It’s been a couple of years since I’ve qualified for SNAP, and, although I often talk about the way SNAP recipients are judged and treated, it had been awhile since I had been on the receiving end. Yesterday, we went on a P-EBT shopping trip. Menu for two weeks in hand, calculators out (I haven’t shopped for two weeks without a calculator in years because of budgeting), we headed into the store. Our menu was a little bougie for us. We made plans for things like Zuppa Toscana soup, beef and broccoli, and spaghetti sauce from scratch.

I know my kids weren’t paying attention, but I noticed that the staples in our house, such as Ramen noodles, went into the cart with a flippant, “Hey, mama, I got some ramen,” while I was asked, “Hey, mama? Can I have some Goldfish?” for things not on our usual shopping list. We didn’t completely lose our heads. I mean, we still purchased off brand everything. And even though it was two weeks of actually preparing food, we did buy some boxed beef stroganoff and noodles. Old habits die hard.

We were almost strutting through the aisles. Fresh kale? Check. Tart apple? Check. Red potatoes? Check. We even bought a small container of organic yogurt for smoothies. Bougie, we were. We didn’t have a care in the world. One half of my family took half the list and the other two took the other. Divide and conquer.

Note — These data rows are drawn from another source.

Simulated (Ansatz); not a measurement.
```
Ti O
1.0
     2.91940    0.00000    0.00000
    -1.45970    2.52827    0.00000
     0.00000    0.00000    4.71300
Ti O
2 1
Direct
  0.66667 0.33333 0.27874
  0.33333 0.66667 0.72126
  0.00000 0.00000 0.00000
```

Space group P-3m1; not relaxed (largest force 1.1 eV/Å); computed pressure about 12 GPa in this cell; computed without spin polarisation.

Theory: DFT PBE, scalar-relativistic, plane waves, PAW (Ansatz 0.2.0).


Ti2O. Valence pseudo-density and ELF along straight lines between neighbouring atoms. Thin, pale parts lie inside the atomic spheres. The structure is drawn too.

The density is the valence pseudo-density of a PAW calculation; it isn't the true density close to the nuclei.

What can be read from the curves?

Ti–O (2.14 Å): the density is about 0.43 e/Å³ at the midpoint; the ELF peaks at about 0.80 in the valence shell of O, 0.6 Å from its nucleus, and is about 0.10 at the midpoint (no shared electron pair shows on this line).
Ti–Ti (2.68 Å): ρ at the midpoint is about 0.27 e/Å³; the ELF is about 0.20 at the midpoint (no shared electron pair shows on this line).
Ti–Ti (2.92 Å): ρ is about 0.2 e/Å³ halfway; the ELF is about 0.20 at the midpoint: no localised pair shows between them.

When it was time to head to the checkout, we had two buggies (remember, we divided up the list). The store, which was quite busy, only had two regular registers open, and we weren’t about to struggle with the self-checkout. It wasn’t until we were standing at the checkout, third in line, when I noticed the cashier’s facial expressions as she rang out a large food order that belonged to a young couple that it hit me: I was once again an EBT user.

I was trying to keep my facial expressions in check because, for once, my daughters weren’t talking about how embarrassed they were to use the card. I didn’t want them to see that I had to take a couple deep breaths to control my anxiety. And see, here’s the thing: I wasn’t embarrassed about using the card. I had NEVER been embarrassed to use the card at the checkout, but it was the look on that cashier’s face and her curt replies to the young couple that had me on edge.

As I stood there, looking at our two buggies of groceries, I could feel the heat in my face. I silently second-guessed my food choices. Maybe I shouldn’t have bought the $7.54 pack of sliced stir fry meat; I could’ve bought cheap steaks at SavALot instead and chopped it myself. Why didn’t I just go there in the first place? Maybe I shouldn’t have bought a cake mix or allowed the kids to have potato chips. And that 2-liter bottle of root beer! Was that food stamp necessary?

The trauma one endures from being poor is real, y’all, and it has long-term effects. It’s not enough that you’re stuck in a seemingly no-win situation, but you have to deal with stereotypes and biases everywhere. I wish the stress and strain of trying to raise your family above that line could be adequately expressed in words, but the experience of poverty can’t be learned from a textbook or a webinar.

I skimmed past a news article the other day about the president wanting to make drug testing for SNAP recipients a law. The fact that so many Americans believe that poverty is synonymous with wrongdoing is heartbreaking to me. States which have chosen to require drug tests have proven that it’s a waste of money; welfare recipients have recorded lower incidents of drug use than non-welfare recipients, but read the comment section on social media and you’ll see that almost everyone not on SNAP knows someone who “sells them for drugs,” yet they won’t put a name to the claim.

We’d rather our government throw money away on drug testing than allow the opportunity to eat higher quality foods. Our bias and prejudice against the poor needs to stop.

Especially now when our world’s topsy-turvy, we need to have empathy. Any of us could find ourselves in need of assistance in a SNAP.